Reputation: 901
There is an example in the article https://docs.confluent.io/current/ksql/docs/developer-guide/transform-a-stream-with-ksql.html:
CREATE STREAM pageviews_transformed
WITH (TIMESTAMP='viewtime',
PARTITIONS=5,
VALUE_FORMAT='JSON') AS
SELECT viewtime,
userid,
pageid,
TIMESTAMPTOSTRING(viewtime, 'yyyy-MM-dd HH:mm:ss.SSS') AS timestring
FROM pageviews
PARTITION BY userid
EMIT CHANGES;
You can see that there is double partitions property defining. In WITH clause we define partitions count for brand new stream (topic). In GROUP BY clause - for incoming messages so as to be able to define to what partition send a message.

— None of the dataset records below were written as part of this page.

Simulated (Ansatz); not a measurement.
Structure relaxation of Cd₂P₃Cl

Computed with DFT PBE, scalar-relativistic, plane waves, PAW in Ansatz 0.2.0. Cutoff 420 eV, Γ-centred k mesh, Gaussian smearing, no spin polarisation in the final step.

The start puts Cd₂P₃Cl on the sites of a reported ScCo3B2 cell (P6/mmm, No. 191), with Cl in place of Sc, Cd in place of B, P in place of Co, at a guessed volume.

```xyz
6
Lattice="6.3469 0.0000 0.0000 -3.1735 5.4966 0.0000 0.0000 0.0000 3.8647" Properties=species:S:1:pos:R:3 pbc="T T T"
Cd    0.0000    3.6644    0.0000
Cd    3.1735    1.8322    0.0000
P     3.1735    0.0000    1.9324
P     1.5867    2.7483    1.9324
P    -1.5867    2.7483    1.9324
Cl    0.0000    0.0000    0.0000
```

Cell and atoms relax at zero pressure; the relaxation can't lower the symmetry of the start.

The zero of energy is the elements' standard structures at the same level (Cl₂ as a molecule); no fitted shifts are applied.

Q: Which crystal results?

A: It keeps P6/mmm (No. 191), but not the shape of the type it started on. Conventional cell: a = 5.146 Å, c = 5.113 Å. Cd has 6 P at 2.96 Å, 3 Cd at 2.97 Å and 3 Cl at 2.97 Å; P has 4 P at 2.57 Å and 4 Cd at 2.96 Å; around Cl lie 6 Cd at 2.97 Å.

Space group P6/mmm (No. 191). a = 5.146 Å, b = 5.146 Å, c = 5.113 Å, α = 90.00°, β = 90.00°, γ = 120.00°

We created a stream with 5 partitions. Let's imagine that we have messages with 6 unique userid. In this case how will messages be distributed over that 5 partitions?
Upvotes: 0
Views: 25
Reputation: 191711
PARTITIONS
is the number of Kafka topic partitions
PARTITION BY
defines which kafka message key is used during record production
Let's imagine that we have messages with 6 unique userid. In this case how will messages be distributed over that 5 partitions
Via Kafka's DefaultPartioner
class
Upvotes: 1